Feature: 3 Innovative Watches By Jaeger-LeCoultre
When you’re a watchmaker with over 1,200 patents to your name, you earn yourself a bit of a reputation. In the case of Jaeger-LeCoultre, that’s being known as the watchmaker’s watchmaker, suggesting not only that the brand supplies other watchmakers with its movements—which it has done to no less than Patek Philippe, Audemars Piguet, Vacheron Constantin, IWC, Chopard, Panerai and Cartier—but has also earned their respect. But is Jaeger-LeCoultre’s reputation built on fixing problems that never existed? Here are three watches to answer that question.
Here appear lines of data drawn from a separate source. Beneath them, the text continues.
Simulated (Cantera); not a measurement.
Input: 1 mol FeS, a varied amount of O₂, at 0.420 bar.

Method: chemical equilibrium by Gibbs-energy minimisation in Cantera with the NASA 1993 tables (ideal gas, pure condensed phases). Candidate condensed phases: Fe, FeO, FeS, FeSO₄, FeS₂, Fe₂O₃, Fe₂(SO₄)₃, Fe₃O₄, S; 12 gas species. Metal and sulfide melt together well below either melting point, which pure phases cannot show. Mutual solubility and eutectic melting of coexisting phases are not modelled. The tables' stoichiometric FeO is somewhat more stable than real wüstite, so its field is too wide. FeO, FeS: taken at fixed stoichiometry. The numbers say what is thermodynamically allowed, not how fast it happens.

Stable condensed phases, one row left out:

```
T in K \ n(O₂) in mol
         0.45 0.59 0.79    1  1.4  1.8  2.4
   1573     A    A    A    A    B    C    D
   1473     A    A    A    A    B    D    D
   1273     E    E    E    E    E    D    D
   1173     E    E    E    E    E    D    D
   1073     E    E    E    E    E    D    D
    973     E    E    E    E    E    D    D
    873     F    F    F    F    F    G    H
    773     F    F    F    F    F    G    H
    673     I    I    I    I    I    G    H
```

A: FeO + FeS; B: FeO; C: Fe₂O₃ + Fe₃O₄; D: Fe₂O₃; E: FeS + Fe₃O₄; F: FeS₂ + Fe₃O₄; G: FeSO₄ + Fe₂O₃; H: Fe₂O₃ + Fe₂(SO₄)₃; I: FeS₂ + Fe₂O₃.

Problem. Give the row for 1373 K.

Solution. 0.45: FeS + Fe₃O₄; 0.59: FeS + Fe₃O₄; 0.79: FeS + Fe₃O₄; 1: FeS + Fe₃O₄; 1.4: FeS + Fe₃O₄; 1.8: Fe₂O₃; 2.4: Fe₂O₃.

Jaeger-LeCoultre Aston Martin AMVOX7 Power Reserve Chronograph 194T470
Despite meeting over a challenge to build an ultra-thin movement in 1903, Edmond Jaeger and Jacques-David LeCoultre didn’t formally join forces until 1937. Edmond Jaeger had been kept busy by world wars, his clockmaking skills drafted by the military for the production of aircraft gauges—a skill he transferred to the motor industry once peace was resumed.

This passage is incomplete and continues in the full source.